I just found a mapping table proposed by John Cowan [1]. It's already pretty old, so it doesn't cover newer Unicode versions, but it's surely better than our current solution.
[1] http://www.unicode.org/mail-arch/unicode-ml/y2003-m08/0047.html
On Sun, Nov 23, 2014 at 11:19 PM, Christian Grün christian.gruen@gmail.com wrote:
Hi Graydon,
I just had a look. In BaseX, "without diacritics" can be explained by this a single, glorious mapping table [1].
It's quite obvious that there are just too many cases which are not covered by this mapping. We introduced this solution in the very beginnings of our full-text implementation, and I am just surprised that it survived for such a long time, probably because it was sufficient for most use cases our users came across so far.

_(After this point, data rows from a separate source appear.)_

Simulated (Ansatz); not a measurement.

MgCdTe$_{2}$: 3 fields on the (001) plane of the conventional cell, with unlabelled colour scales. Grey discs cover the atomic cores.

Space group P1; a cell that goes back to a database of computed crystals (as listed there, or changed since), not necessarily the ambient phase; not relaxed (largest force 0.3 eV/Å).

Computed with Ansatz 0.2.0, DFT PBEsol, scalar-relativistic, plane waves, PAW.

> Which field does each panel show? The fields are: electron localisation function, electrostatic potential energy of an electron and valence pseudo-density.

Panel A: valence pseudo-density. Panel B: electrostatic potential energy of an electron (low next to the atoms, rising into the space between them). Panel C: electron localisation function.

However, I would like to extend the current solution with something more general and, still, more efficient than full Unicode normalizations (performance-wise, the current mapping is probably difficult to beat). As you already indicated, the XQFT spec left it to the implementers to decide what diacritics are.
I'd like to advocate for an equivalent to the "decomposed normal form, strip the non-spacing modifier characters, recompose to composed normal form" equivalence because at least that one is plausibly well understood.
Shame on me; could you give me some quick tutoring what this would mean?… Would accepts and dots from German umlauts, and other characters in the range of \C380-\C3BF, be stripped as well by that recomposition? And just in case you know more about it: What happens with characters like the German "ß" that is typically rewritten to two characters ("ss")?
Thanks, Christian
[1] https://github.com/BaseXdb/basex/blob/master/basex-core/src/main/java/org/ba...